Nov 20, 2011

A Suburbian experience


Seattle and me wasn’t love at first sight. Or, should I say Seattle and me didn’t really get a chance to properly meet that first time. It was March 1993; we had taken off from our Swedish village just outside Umeå in the snow-melting season, leaving vinyl clothing and friends behind, not going to miss the first, but the second.

Sitting in the car, picked up at Seatac by Annie, the American grandmother to be, my first picture of Seattle was those huge orange cranes standing on their tall legs in the port, pointing to the water and downtown with their stretched necks. We were fascinated, my sons and I, peaking out from the back of the car, by those gigantic steel dinosaurs guarding the city. I didn’t know by then that they really do. How iconic and symbolic they are. Connecting the water, the Pacific Ocean and Asia to land and soil, Seattle and the US.

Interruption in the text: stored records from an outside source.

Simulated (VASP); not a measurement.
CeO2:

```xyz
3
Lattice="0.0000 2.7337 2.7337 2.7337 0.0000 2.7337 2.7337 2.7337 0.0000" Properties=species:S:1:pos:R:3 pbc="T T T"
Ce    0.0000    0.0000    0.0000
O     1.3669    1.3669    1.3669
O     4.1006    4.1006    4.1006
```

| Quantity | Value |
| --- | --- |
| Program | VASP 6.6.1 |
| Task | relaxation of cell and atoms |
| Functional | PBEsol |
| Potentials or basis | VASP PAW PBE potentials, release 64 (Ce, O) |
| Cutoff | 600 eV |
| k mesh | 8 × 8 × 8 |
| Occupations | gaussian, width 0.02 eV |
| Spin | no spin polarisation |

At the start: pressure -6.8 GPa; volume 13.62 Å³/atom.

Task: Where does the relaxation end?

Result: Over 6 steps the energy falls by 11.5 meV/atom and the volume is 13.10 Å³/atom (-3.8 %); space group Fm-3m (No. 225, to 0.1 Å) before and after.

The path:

And then I didn’t really see Seattle for a while, cause that drive took us cross Lake Washington to one of those fresh townhouse neighborhoods that looks like it’s just been laid out; flower beds, well trimmed lawns, shining new cars perfectly parked in a spotless setting. I had landed in Suburbia.

The foreign planet Suburbia for three rainy spring months with two little boys, four and six years old. A planet empty of life except for the flowerbeds and the cars. A mystery it was. In the morning the cars were gone. In the evening they were back, all neatly parked on the driveway. We never saw anyone driving them, though. Or walking the lawns. Or picking up the newspaper from the mailboxes. We didn’t see one single person in the neighborhood except for the gardeners arriving in their trucks for three months! My sons created a safe cocoon for themselves, happy wrestling crazy giggling, unreachable to the world around. That’s when they became Trouble & Trouble, a nickname their American grandfather Harold came up with fondly tickling them to an even more hysterical craze.

So, we needed to break out of Suburbia. And we did. We saw Seattle from the top of the Space Needle, rode the Monorail, watched the Mariners loose at Kingdome, had blue berry pie in Twin Peaks Country, watched orcas on San Juan Island and did the Olympic Peninsula. It wasn’t possible to break out of the spring rain though. Forks and the rain forest in April was more Twilight than any devoted fan could ever dream of, and since this was pre vampire time it didn’t do us much good.

But. The sun and mid June came and The Emerald City and The Beautiful Northwest grew on me. Mount Rainier showed up like this unreal breath taking backdrop. Trouble & Trouble picked up their first English words and grandpa Harold regained some Swedish from his Montana childhood. Friendly people smiled and waved in the 4-way stops. Downtown was all shiny blue tall glass and the waterfront smelled exciting adventures on water and land.

And it was time to say goodbye. Time for Midsummer’s, the maypole and day light nights back in my northern Swedish village. Arriving there very different from when I departed. This planet that used to be so familiar had changed. No, Seattle hadn’t been love at first sight, but here I was, carrying a piece of the shining Emerald City in my heart. Knowing that I would need to return.